The biggest reason to choose to not allow this, is that if you can send bigger emails, emailboxes grow significantly larger quickly. This means that email boxes themselves need larger quotas and thus servers need more harddisk space. More space means more costs in the end, but it depends on how futureproof your company is.

For example, if you have Office365 email, you get to deal with quotas of 50gig per mailbox user, but then, Office365 does not restrict in small attachment sizes either.

Secondly, enabling this for emails inside the company is one thing, but it doesn't matter what setting you change, as soon as the email leaves the company, it is also up to the receiver if they can actually receive emails with large attachments. Often for the same reason as above, a maximum email size of 5mb is permitted, anything above is automatically discarded and an email is returned stating the mail was not delivered because the attachment exceeded the maximum allowed.

If you are indeed sending emails to addresses outside of your company, it is very well possible the error you received was actually from the remote server. The way to know for sure, If outlook gives you a message box before hitting send, its on your end. If you receive an email with a NDR (Non-delivery Report), then its on the remote side.

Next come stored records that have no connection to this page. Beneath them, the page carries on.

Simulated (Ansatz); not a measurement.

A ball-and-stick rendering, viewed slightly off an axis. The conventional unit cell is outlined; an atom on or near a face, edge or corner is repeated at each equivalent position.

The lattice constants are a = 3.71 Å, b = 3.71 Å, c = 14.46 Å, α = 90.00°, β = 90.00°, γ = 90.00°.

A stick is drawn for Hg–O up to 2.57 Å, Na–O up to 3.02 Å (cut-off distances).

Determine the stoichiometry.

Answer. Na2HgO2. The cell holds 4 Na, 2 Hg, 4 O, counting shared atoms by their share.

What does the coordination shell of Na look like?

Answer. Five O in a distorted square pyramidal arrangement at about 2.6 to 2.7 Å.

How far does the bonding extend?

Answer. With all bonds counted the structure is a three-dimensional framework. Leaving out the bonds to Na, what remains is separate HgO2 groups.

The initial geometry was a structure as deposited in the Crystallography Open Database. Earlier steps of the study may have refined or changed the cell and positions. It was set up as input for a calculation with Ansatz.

Lets say the mail is indeed going to remain inside the company... From an IT perspective, if the file is going to be shared between someone and remains inside the company, why not place the file on a network share and in the email tell them where to find it? If it is not for everyone's eyes, then ask your IT department to create a folder for you that only you and said persons have access to, and explain you have to send files of a large size and that email is not working. They will gladly setup this folder for you.

So long story short, If the email stays inside the company, ask for a network share and explain why you need it. If the email does leave the company, you will have to find alternatives.

You mention OneDrive or other sharing sites. This is indeed one of the methods you can use. I personally would use www.wetransfer.com as service. This is a service specifically used for sharing large files over the internet with someone else. If you fear that the content can only be read by the recipient, then use a program like Winrar or 7zip, zip the file into a password protected archive, upload and send the file using wetransfer, and email the password separately. Then there is no way for anyone other than the recipient to access the content of the attachment.